How To Help Human Trafficking Bill H.R. 181 Pass Without Its Anti-Abortion Rhetoric
Right now, the Senate is deadlocked over an anti-abortion restriction in a human trafficking bill that would block victims from using funds granted to them on abortion procedures. Both sides have accused the other of turning the Justice for Victims of Trafficking Act, HR 181, into an abortion debate, with Democrats in the Senate claiming it's another ploy to expand abortion restrictions — but this time, the health of human trafficking victims is in jeopardy. Senate Republicans, meanwhile, have charged Democrats with politicizing what was once a bipartisan bill.
Now, Senate Majority Leader Mitch McConnell says the Senate won't move forward on confirming the nomination of Loretta Lynch to attorney general until the human trafficking bill is resolved. “If they want to have time to turn to the attorney general, we have to finish the human trafficking bill," McConnell said Sunday on CNN's State of the Union.
Of course, that most likely means the Democrats will have to suck it up and approve of the anti-abortion provision. But on Tuesday, the Senate remained at an impasse as the human trafficking bill with the anti-abortion restriction failed to garner 60 "yea's" in a cloture vote.
The bill's contentious abortion ban applies the language of the Hyde Amendment to the money in the would-be created victims' fund. The Hyde Amendment bars federal taxpayer funding from going toward abortion, except for cases of rape, incest, or when a woman's life is at risk. Problem, is the victims' fund will not be composed of taxpayer dollars, but fines collected from convicted traffickers.
"The provision that Sen. McConnell so dismissively and cavalierly referred to as 'boilerplate' hurts women across the country, denying those struggling to make ends meet from accessing safe and legal abortion," Planned Parenthood Action Fund President Cecile Richards said Sunday in a statement. "Not only would the trafficking bill apply that harmful provision to women who have been victims of trafficking, but it would go even farther in restricting new funding."
As the Senate heads back to the drawing board, here's how you can lobby your senators to pass the Justice for Victims of Trafficking Act — without any reproductive health restrictions — and help human trafficking victims…
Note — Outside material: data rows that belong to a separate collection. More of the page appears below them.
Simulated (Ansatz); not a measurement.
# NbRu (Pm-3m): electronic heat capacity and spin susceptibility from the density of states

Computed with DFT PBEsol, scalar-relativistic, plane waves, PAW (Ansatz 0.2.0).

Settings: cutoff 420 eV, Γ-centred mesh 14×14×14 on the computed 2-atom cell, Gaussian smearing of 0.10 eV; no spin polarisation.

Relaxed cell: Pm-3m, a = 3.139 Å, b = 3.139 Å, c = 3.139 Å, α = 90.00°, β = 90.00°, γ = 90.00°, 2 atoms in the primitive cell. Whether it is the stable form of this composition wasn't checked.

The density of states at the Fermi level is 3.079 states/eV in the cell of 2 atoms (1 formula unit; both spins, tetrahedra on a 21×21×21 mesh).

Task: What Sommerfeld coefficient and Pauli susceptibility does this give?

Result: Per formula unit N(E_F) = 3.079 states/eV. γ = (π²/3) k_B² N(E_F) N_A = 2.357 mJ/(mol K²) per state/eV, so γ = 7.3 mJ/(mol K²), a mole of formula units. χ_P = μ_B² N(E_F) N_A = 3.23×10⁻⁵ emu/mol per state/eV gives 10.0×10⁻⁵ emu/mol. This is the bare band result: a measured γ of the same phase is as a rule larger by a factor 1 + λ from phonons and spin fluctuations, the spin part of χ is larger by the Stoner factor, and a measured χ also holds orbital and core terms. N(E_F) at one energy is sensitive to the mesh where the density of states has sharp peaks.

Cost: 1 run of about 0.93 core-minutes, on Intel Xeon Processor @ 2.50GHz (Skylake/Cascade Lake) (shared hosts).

Tweet With The #StrikeTheBan Campaign
Reproductive rights organizations such as NARAL Pro-Choice America, the Center for Reproductive Rights, Planned Parenthood, the National Partnership for Women & Families, and the All* Above All coalition have begun tweeting under the #striketheban hashtag. Use the hashtag to urge Republican Senators to pass a clean bill and tweet facts about the harms of human trafficking and abortion bans.
Sign A Reproductive Health Petition
Many reproductive health organizations have also begun lobbying the Senate with petitions directed at the bill's sponsor, Sen. John Cornyn (R-Texas), and his fellow Republicans. You can sign a petition with the Planned Parenthood Action Fund, the National Partnership for Women & Families, and All* Above All.
Donate, Donate, Donate
If you have some extra cash leftover from your tax return, then consider donating to one of the many human trafficking foundations here in the United States. There's the Los Angeles-based Coalition to Abolish Slavery and Trafficking (CAST), UNICEF USA, or the Polaris Project.
You can also donate to the National Network of Abortion Funds, which helps cover the costs of procedures, travel and daycare for people seeking abortions. Abortion funds are currently located in more than 40 states.